In a standing-room only session at Heavy Duty Aftermarket Week in Las Vegas in January, a panel discussion duked it out between the views of the dealer and the independent aftermarket distributor.
Karon and Calbi agreed that a national network is an important dealer advantage -- one distributors need to come together to address.
Representing the dealer side was Michele Calbi, vice president, parts, Navistar Defense. Calbi previously was vice president at Swift Transportation and before that a general manager at Freightliner, so she was able to give a good accounting of the OE's perspective on the issues, as well as how a big fleet views the situation.
In the distributor's corner was Marc Karon, president of Total Truck Parts in Florida. Moderating the session was another distributor, David Scheer, president of Inland Truck Parts, a large multi-location distributor, service provider and remanufacturer in the Plains states.

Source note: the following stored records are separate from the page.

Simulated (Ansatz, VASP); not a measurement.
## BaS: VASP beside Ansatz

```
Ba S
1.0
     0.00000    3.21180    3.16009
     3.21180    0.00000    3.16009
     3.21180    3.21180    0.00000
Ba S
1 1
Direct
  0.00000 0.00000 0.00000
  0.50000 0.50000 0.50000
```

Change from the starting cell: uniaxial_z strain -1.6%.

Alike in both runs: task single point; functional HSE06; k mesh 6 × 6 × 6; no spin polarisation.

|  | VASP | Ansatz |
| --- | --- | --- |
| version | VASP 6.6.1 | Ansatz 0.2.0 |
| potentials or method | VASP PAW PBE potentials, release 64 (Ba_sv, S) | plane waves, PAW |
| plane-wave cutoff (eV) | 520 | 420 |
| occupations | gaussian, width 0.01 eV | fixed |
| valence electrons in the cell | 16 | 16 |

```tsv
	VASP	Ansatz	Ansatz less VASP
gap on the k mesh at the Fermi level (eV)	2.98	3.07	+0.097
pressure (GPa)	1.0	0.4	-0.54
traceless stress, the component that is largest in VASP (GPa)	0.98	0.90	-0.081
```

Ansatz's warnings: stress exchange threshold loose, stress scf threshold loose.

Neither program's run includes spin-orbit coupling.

What follows is an edited and in some cases paraphrased account of the panels' comments.
Q: Do you think the marketplace is well served by two channels, OE dealers and independents?
Calbi: I don't think the OE or the distributor make that decision. I think the marketplace makes that decision. I think it's extremely important that customers have choices, and we facilitate that, but again, that decision ultimately goes to that consumer. You see some businesses fail because they won't change; they aren't providing what the customer or marketplace has demanded.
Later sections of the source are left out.